However You Slice It, John Bolton Undercuts His Credibility By Exploiting A Deeply Serious Allegation To Sell Books
Emily Jashinsky
By

Former National Security Advisor John Bolton included a truly stunning allegation of misconduct by President Trump in his new book, which the ousted official promoted by excerpting in a Wall Street Journal op-ed. Bolton accuses Trump of okaying Chinese President Xi’s construction of concentration camps during a G-20 dinner last June, and “pleading with Xi” to seal his reelection.

The severity of Bolton’s allegation is his own worst defense. There is only one reason he didn’t go public with it until now, and that’s to boost the book, and increase profits. It’s an outrageous scandal, not nearly as outrageous as Trump’s alleged comments, but outrageous enough that it raises immense questions about Bolton’s character.

The book is reportedly based on Bolton’s extensive personal notes from his time in the Trump White House. Here’s the relevant excerpt of his piece in the Wall Street Journal (emphasis added):

Trump then, stunningly, turned the conversation to the coming U.S. presidential election, alluding to China’s economic capability and pleading with Xi to ensure he’d win. He stressed the importance of farmers and increased Chinese purchases of soybeans and wheat in the electoral outcome. I would print Trump’s exact words, but the government’s prepublication review process has decided otherwise.

At the opening dinner of the Osaka G-20 meeting in June 2019, with only interpreters present, Xi had explained to Trump why he was basically building concentration camps in Xinjiang. According to our interpreter, Trump said that Xi should go ahead with building the camps, which Trump thought was exactly the right thing to do. The National Security Council’s top Asia staffer, Matthew Pottinger, told me that Trump said something very similar during his November 2017 trip to China.

Let’s assume for the sake of argument that Bolton’s story is accurate. He certainly believes it to be true. The allegation that a sitting president okayed concentration camps and asked the leader of an enemy country to ensure his reelection is not information you keep private until launching a book. It is obviously so severe it warrants immediate action, and is of great news value to the public. We deserve to know if our president is lending his approval to Chinese concentration camps.

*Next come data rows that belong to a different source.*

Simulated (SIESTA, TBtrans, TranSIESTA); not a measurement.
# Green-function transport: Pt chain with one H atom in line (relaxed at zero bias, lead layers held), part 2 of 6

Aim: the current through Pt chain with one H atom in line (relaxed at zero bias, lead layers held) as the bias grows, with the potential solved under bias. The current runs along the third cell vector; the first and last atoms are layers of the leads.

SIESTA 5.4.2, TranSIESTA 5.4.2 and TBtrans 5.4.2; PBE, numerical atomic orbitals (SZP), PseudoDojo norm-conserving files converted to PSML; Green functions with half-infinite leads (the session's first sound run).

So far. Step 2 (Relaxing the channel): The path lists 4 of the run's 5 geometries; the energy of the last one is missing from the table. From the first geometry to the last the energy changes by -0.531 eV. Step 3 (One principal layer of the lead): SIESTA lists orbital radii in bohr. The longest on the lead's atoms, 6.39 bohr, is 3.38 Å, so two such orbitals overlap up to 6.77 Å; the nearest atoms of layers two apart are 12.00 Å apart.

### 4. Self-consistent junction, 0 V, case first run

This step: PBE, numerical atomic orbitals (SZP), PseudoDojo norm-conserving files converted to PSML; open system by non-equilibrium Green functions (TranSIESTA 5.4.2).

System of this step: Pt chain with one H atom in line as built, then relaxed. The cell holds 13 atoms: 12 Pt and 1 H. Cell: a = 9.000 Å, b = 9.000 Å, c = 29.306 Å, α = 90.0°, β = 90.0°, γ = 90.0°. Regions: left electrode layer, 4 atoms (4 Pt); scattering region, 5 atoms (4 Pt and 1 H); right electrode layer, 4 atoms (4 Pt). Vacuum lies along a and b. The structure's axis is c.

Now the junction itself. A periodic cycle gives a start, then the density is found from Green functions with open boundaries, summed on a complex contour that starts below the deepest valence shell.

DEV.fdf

Even if Bolton felt it was most prudent to fight internally against Trump’s instincts during his time in the White House, this allegation is so serious he should have immediately revealed it after leaving. We know Bolton agrees it’s a serious allegation because he’s using it to sell books.

U.S. Trade Representative Robert Lighthizer told the Senate on Wednesday that Bolton’s facts were wrong. “Absolutely untrue. Never happened. I was there. I was at the meeting … nothing like that happened,” said Lighthizer, calling the allegation “Completely crazy.”

I have no idea who’s telling the truth. Bolton’s story may be outright false or simply misleading. Lighthizer may be wrong. Perhaps Bolton’s retelling is accurate, although I think it’s likely missing context.

If Bolton is right, this is a scandal of historic proportion, one that indicates (or underscores, depending on your position) our president is morally and practically unfit for office. Then again, if Bolton were right, you’d think he would be disturbed enough not to save the item for his book.

While the media is now championing Bolton as a virtuous whistleblower, one of two things must be true: Either Bolton is telling the truth and exploited a scandal for personal profit, or he’s misleading the public with an allegation of grave misconduct against the president. Whether it’s the first possibility or the second, Bolton is acting in very bad faith, and it reflects on his credibility.